A Density Problem: A Review of “Equipping Counselors for Your Church” by Robert Kellemen

KellemenBob Kellemen has written a fantastic book, whose content often gets lost in the overwhelming flood of details. As the new pastor of discipleship and counseling at Cornerstone Baptist Church, one of my goals is to equip our congregation to fulfill the “one-another” commands of Scripture. This book provides some great help as I prepare to do that. But the density of the organizational details makes this book often frustrating. Equipping Counselors for Your Church will lose readers in the density of its training strategy.

There’s no denying that Kellemen knows what he is doing when he writes a book like this. He has been a counselor, professor, pastor, and coach for many years. As the Executive Director of the new Biblical Counseling Coalition he is pulling resources and voices from a variety of Biblical counseling organizations together to serve the church. In this particular book he draws from his years of experience, and the pool or resources he has acquainted himself with, to provide churches with the tools they need to equip their churches for Biblical counseling ministries. It’s a great goal, and it seems that Kellemen is the guy to do it.

The book is broken down into four parts, following the author’s 4E strategy. This 4 step process involves Envisioning God’s Ministry, Enlisting God’s Ministers, Equipping Godly Ministers, and Empowering Godly Ministers. The four parts of the book cover one of the four steps in the process, unpacking the details of what each looks like fleshed out in the church. One of the strengths of this book is the overall church focus of the author. Kellemen is not interested in launching counseling ministries as a distinct ministry of the church or an arm of the church. He is interested in equipping churches to be places of Biblical counseling, not simply places where it happens. Of his goals in writing this book, Kellemen says:

This book’s 4E Ministry Training Strategy offers a twenty-first century, best practice manual for Christ-centered, church-based, comprehensive, compassionate, and culturally informed mobilization of the priesthood of all believers. (20)

He addresses both informal and formal counseling, though he is clearly more focused on the latter. He instructs us on the community basis for developing and envisioning our counseling ministry, and how to train the most people for maximizing our ministry’s potential output. These are Kellemen’s strengths  The book however can at times swallow these strengths in the density of strategic plan’s outline.

The structure of the strategy can be overwhelming simply by sheer fact that there are so many details. So the 4Es (Envision, Enlist, Equip, Empower) sometimes go by more common labels: core values, connected people, coached people, comprehensive strategy. Under “Envisioning” we learn about the MVP-C, that is the Mission Statement, Vision Statement, Passion Statement, and Commission Statement (and the dash is not unimportant either). Under each of those there are more details, like developing the SWORD congregational evaluative tool, or utilizing the 4Cs as a good foundation for evaluation (Biblical Content, Christlike Character, Counseling Competency, and Christian Community). This list itself could become dense. We learn about the 4Gs of conflict resolution, the core proficiencies of competent counselors, and so and so on. There are so many acrostics in this book that it can feel like death by acrostic sometimes. These are not the strengths of this book.
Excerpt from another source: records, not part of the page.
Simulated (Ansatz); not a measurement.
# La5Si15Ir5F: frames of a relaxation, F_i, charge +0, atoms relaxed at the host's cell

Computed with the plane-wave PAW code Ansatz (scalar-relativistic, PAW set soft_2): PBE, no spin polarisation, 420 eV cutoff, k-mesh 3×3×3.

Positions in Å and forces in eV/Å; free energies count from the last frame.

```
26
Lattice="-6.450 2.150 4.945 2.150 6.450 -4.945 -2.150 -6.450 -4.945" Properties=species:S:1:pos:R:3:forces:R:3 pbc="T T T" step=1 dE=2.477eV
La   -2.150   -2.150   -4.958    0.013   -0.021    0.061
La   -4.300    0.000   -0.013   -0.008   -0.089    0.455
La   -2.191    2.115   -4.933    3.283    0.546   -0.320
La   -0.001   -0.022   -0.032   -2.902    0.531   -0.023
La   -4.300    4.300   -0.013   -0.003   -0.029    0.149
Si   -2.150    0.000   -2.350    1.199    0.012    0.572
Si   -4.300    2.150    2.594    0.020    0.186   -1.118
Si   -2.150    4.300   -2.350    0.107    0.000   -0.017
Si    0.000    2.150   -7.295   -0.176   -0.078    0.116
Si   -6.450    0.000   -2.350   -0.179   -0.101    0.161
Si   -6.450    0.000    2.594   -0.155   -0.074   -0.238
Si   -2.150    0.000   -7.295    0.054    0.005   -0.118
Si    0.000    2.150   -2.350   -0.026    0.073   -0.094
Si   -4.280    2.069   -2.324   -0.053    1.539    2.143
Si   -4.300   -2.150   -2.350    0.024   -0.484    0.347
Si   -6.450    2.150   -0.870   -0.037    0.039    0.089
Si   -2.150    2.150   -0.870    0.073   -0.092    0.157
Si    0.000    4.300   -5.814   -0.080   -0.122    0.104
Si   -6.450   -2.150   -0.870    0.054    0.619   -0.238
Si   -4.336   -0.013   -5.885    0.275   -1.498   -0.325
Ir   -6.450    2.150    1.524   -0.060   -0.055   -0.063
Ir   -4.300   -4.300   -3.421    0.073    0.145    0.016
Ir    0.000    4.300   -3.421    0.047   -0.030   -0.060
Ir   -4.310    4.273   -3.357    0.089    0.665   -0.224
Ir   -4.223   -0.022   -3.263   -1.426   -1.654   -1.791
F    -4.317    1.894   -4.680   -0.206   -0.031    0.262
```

One must concede that in training a church to equip counselors there is a lot of content that must be communicated and Kellemen has done his best to organize that content and make it accessible for readers. Yet, these details become so overwhelming that it can actually distract readers from the quality content communicated. Kellemen has so much to teach us about how to equip pastors, but the organization of his strategic plan feels simply dense.

I really enjoyed much about this book, though my review may not evidence it. I genuinely believe there’s much here that I can use, will use, and have benefited from. And maybe the book warrants a second reading before I shelve it. But there are parts of the book where the outline of the strategic plan becomes so complicated (with sub-points under sub points under main points) that it can begin to lose its value. As much as I value the content of the book I am not sure I will recommend it as a great resource to other pastors. Kellemen has much to teach us, but I don’t think he succeeds in communicating it all very well in Equipping Counselors for Your Church.